Amazon and Shopify together now account for approximately 50% of U.S. e-commerce.
According to Marketplace Pulse estimates, Amazon generated roughly $440 billion in U.S. sales in 2025, representing a 35.7% share of the $1.2 trillion U.S. e-commerce market. Shopify, reporting a U.S. market share figure for just the second time in its Q4 2025 earnings call, claimed a 14% share, up from 12% a year prior. The combined figure lands at 49.7% — Amazon’s encompassing both its own retail and marketplace operations, Shopify’s aggregated across millions of merchant storefronts.
As recently as 2021, the two together held an estimated 43%. The gap closed slowly through 2022 and 2023, then accelerated across the last two years as both companies compounded growth against a maturing market.
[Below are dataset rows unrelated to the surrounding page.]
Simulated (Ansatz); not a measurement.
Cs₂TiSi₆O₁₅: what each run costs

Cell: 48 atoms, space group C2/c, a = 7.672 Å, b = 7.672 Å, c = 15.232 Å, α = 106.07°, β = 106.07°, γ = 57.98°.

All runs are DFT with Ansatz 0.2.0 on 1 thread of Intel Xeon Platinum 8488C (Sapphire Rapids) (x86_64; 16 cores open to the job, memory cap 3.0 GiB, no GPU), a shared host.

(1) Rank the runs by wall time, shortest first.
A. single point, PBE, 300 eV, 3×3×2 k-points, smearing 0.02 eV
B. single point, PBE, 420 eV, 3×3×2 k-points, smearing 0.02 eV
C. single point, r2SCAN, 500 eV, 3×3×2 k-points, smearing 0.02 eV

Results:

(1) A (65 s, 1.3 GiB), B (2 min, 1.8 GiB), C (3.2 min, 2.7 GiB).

Shopify’s public claim is notable in itself. It has previously declined to express its scale in market share terms — retail market share is conventionally a metric for destinations, places consumers go to spend money. Amazon has a market share because shoppers go to Amazon. Walmart has one for the same reason. No consumer goes to “Shopify” to shop. Its GMV is the aggregate of millions of independent storefronts, each with their own URLs and brand identities, making it closer in structure to a payment network than a retailer.
That the company now frames its scale this way reflects both the sheer size of the number and a broader industry acceptance that aggregating merchant GMV into a platform-level figure is a valid measure of infrastructure-layer market presence. The data supports the confidence. Shopify’s global GMV of $378 billion is now 66% as large as Amazon’s third-party marketplace GMV of $575 billion, up from 40% in 2020 and 25% in 2018.

The two companies represent divergent answers to how commerce should be organized online, not competing shopping destinations for the same consumer. Amazon’s marketplace is infrastructure that sellers inhabit but shoppers rarely see — buyers interact with Amazon, not the millions of sellers behind the listings. Shopify’s merchants own their storefronts, their customer relationships, and their brand identity, selling directly to consumers who arrive at their door. Both models are growing, but they arrived at this combined 50% share from opposite directions, and the line between them, though blurring at the edges as Amazon sellers build DTC sites and Shopify merchants list on Amazon, remains fundamentally intact.
The flip side of this is that every other player in U.S. e-commerce is operating in the remaining half, and that half is increasingly contested. Walmart remains the most important presence there — the only genuine competitor to Amazon at scale — but its marketplace, estimated at roughly $10 billion in GMV, is still a fraction of Amazon’s volume. eBay posted $39.1 billion in U.S. GMV in 2025, up 10% year-over-year, having found its footing by refocusing on enthusiasts and collectors rather than chasing new-in-season goods it acknowledged it couldn’t win. TikTok Shop reached an estimated $15.1 billion in U.S. GMV in 2025, genuine scale for a platform in what was only its second full year, though still a rounding error relative to the two leaders. Temu and Shein occupy the ultra-low-price segment, their de minimis advantage now structurally eroded. Target’s marketplace has never meaningfully scaled.
Two models — centralized marketplace and decentralized infrastructure — each reached maturity at roughly the same time. U.S. e-commerce has quietly organized itself around both, and the space between them is where every other player is now making its case.